Dangerous currents beneath the surface in Albee's intense drama - The Leamington Observer

Dangerous currents beneath the surface in Albee's intense drama

A Delicate Balance, Loft Theatre, Leamington


THE INTERWOVEN relationships and potentially volatile chemistry of a family are at play in this hefty, densely-constructed but ultimately rewarding staging of Edward Albee’s dissection of American domestic life.

Opulent, educated and fully-stocked at the bar, this should be a family at ease and in harmony, but any such veneer is, on closer inspection, fatally thin and riven with cracks. Discontent, bitterness and finger-pointing are never really that well concealed.

The return of a daughter fleeing her fourth failed marriage and the unexpected arrival of friends fleeing something which never becomes apparent, make for a full house and, once that bar’s been pressed into vigorous and unremitting service, that thin veneer all but disappears.

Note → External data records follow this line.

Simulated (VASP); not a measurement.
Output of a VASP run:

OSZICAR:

These are not people whose lives we can really identify with and the language is sufficiently overblown and, at times, ponderous to move them even further away from us. Nevertheless, the quandaries of family versus friends, bluff male head of the clan versus more astute supporting female, stereotype ideals versus blunt human reality – all resonate to a point.

There is a full collection of finely-drawn and beautifully-timed performances from the company of six.

Lorna Middleton as the steely, controlled matriarch is perfectly at home throughout, as relaxed and unhurried in her home as her husband, played by Craig Shelton, is uncomfortable and vulnerable. The delicate balance between them, one of several underpinning Albee’s drama, tilts from side to side and even in its quieter, tranquil moments is never absolutely still or resolved.

Credit must also go to Leonie Frazier as the booze-soaked sister whose edgy, too-honest presence threatens to upset any lasting balance this odd group may at any time achieve.

Sue Moore handles the dynamics of a long but frequently sedentary weekend with an abundance of style and a pleasing sense of pacing, all very confidently staged against Richard Moore’s atmospheric design.

In a piece where the difficult decisions which are made are of far less importance than the process by which they are reached, the feeling is constantly that something has to give. But even when the far-from-welcome guests unilaterally opt to make things easier by simply leaving, there’s no let-up in the family’s prevaricating and destructive soul-searching.

The morning’s tentative sunshine and uneasy peace is a fitting metaphor for the whole; is the fragile resolution really worth the journey? It’s the tension, not the release, in this intriguing which will stay with us.